Speaking at the 14th Annual Convention of the Association of Investment Bankers of India (AIBI), Pandey said gaps in disclosures not only undermine investor understanding but can also prolong fundraising timelines due to repeated regulatory queries.
“Disclosures on capital structure must clearly explain past capital raisings, preferential allotments and changes in control — especially those close to the IPO,” Pandey said. “We also expect greater clarity on the business model, with transparent explanations of revenue and cost drivers,” he added.
The Sebi chairman noted that the regulator continues to see recurring shortcomings in offer documents that reduce transparency for investors. He also urged companies to strengthen the Management Discussion and Analysis (MD&A) section, saying it should move beyond descriptive narration and instead explain the key internal and external drivers of performance.
“Our inspections show that due diligence is not always independent and, at times, relies excessively on issuer undertakings… Projections, particularly for working capital and capex, must be independently verified, and supporting documents should be maintained for all material statements,” Pandey said.
The Sebi chairman also flagged the mismatch often seen between valuations in the unlisted market and prices discovered during IPO book-building.
Responding to a question on the surge in unlisted market activity, Pandey said, “Pre-listing and post-listing are different worlds. There are a large number of unlisted companies, and how we deal with this is something we need to explore, in consultation with the Ministry of Corporate Affairs.”
Pandey’s remarks come amid a strong IPO cycle. India has emerged as the world’s largest IPO market by number of issues and the third-largest by value, with 311 IPOs raising ₹1.7 trillion in the first nine months of 2025-26 (M9FY26).
Overall equity mobilisation has crossed ₹3.8 trillion while debt issuances have raised ₹6.8 trillion, according to Sebi data.
Sebi’s internal estimates indicate that a further ₹1.5 trillion of fundraising is currently in the pipeline.
Pandey said the regulator will soon roll out a pan-Indian programme on corporate bonds to enhance issuer and investor awareness.
Sebi is also working to deepen participation in real estate investment trusts (Reits) and infrastructure investment trusts (InvITs).
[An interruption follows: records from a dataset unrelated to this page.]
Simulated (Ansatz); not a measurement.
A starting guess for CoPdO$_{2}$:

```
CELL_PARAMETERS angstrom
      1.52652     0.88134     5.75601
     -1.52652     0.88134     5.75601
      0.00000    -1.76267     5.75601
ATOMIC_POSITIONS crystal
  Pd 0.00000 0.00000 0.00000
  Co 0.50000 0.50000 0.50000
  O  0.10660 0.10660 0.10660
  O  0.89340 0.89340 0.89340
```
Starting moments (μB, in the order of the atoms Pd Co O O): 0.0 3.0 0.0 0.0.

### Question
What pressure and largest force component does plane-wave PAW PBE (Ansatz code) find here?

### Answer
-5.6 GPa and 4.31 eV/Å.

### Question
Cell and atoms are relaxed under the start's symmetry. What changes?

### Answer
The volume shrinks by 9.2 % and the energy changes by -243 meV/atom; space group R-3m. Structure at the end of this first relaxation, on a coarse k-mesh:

“We are engaging institutional investors to increase participation in Reits and InvITs, coordinating with the Ministry of Finance to accelerate public asset monetisation, and working with Insurance Regulatory and Development Authority of India, Pension Fund Regulatory and Development Authority, and Employees' Provident Fund Organisation to facilitate greater participation from entities under their supervision,” he said.